I've used the red Alnicos, the 40/40 Ceramic, and the 8" Alnico San Rafael...
The Original H1 is my speaker.
I have an itch to try a 10" SR Ceramic in a sealed cabinet.. I would expect it to be noticably less loud since it's rated at 94db. This volume drop would be great for me.. as long as the tone is RIGHT!
There's an endless supply of great gear that will make you louder.. but, great gear that will drop the decibels is a treasure.
I have a wife and four kids that don't always want to hear noise comin' from the basement.
Post by scottatsvva on Dec 11, 2010 0:33:16 GMT -5
Sorry, posted this in another thread, then noticed this one, which is actually a better fit for my following comments.
I do have one comment to add to the efficiency equation. And that is, in the guitar frequency range, the human ear "hears" the higher frequencies slightly better than we do the lower frequencies. Ever been listening to a band play and notice that the guy with the brighter amp/speaker combination cuts through the band mix better? It's because we simply hear those frequencies better.
We have done quite a few speaker sound tests here using a calibrated sound level meter. And, I can't tell you how many players have been surprised when the "less loud sounding" warmer (e.g. darker) speaker actually measures higher in measured dB's than the "louder sounding" bright speaker that we are comparing it with!
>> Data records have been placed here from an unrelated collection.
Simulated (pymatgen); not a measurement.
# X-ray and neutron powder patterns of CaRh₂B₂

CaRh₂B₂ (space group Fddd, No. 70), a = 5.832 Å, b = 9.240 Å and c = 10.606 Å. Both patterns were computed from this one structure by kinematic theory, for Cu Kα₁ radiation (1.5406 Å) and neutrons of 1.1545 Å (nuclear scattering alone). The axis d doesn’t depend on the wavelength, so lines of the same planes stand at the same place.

Sometimes this phenomenon can be subtle and sometimes not so subtle. Therefore, it is always best to let you own ears be your guide and listen to the speakers first if you have the opportunity to do so.
If not, then at least keep in mind that while the efficiency number can help you make a better informed choice, it isn't the only criteria to be considered.
Another issue to keep in mind is that not all the manufacturers accomplish Thiele-Small testing using the exact same test setups, test configurations or even the same data capture programs. So, comparing numbers from one manufacturer to another might be (and most likely will be) an "apples to oranges" comparison.
T/S testing and the resulting numbers can be a great way to educate yourself to make a better speaker decision. But again, if you can hear the speakers yourself, that would be ideal. If not, just keep it in mind that the results from one manufacturer may have been derived from a slightly or possibly even not so slightly different test setup and configuration than the other manufacturer.